As a child growing up in San Francisco, I remember many a time accompanying my Dad to a Chinatown joint, where he’d order a plate of fluffy steamed rice topped with an ample portion of cleaver-chopped roasted duck for all of $5.
It was cheap, filling and satisfying.
I couldn’t help but flash back to that no-frills dish when I had a far more luxurious version recently at Hakkasan in San Francisco, when I was invited in as a guest of the restaurant.
Oh sure, you can have roast duck with rice here. But it’ll set you back $40.
Yes, that plate of duck alone — 12 slices of gorgeous mahogany skin each covering a sliver of meat resting on a smear of hoisin sauce — is $36.
Nope, this is definitely not my late-Dad’s duck rice plate. Nor his kind of Chinese restaurant. Not that that’s necessarily a bad thing.
It’s just that for most of us accustomed to mom-and-pop neighborhood Chinese food at moderate prices, Hakkasan’s steep tab can be a shock.
But should it be? After all, so many of us are willing to shell out hundreds of dollars per person for a tasting menu at all manner of Western restaurants. So should we blanch when a Chinese restaurant dares enter that realm of cost?

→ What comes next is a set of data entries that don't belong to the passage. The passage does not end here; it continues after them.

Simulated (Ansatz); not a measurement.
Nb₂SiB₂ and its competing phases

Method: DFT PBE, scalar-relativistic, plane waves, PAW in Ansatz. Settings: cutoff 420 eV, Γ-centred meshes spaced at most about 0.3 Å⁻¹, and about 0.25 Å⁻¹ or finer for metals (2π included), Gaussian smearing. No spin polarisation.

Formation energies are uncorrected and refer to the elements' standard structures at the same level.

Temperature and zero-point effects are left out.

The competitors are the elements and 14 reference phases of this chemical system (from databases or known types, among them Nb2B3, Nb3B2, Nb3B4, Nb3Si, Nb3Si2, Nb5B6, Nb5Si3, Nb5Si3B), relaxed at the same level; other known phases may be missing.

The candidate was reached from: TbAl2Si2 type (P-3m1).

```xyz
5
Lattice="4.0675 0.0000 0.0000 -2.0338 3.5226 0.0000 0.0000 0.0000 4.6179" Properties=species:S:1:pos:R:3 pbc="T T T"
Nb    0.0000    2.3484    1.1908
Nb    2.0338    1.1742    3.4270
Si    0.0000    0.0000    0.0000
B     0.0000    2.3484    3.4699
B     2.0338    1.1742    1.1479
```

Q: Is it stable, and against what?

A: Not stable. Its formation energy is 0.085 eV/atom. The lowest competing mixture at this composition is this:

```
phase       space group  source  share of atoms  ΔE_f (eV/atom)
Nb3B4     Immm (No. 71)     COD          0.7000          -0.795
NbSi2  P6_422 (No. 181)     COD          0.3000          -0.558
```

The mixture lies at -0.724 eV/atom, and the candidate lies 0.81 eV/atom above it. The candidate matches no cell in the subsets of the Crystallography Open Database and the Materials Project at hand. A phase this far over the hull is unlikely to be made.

Hakkasan does offer up luxuriousness to the max. With outposts in Dubai, Miami and Las Vegas, Hakkasan is as glitzy as you can imagine.
It’s located in the iconic One Kearny building off Market St. Walk through the door to find a host at a stark, blue-purple illuminated counter who will instruct you to take the elevator up to the second floor to the restaurant. The aroma of incense is already noticeable and assaults even more when the elevator opens up to the restaurant.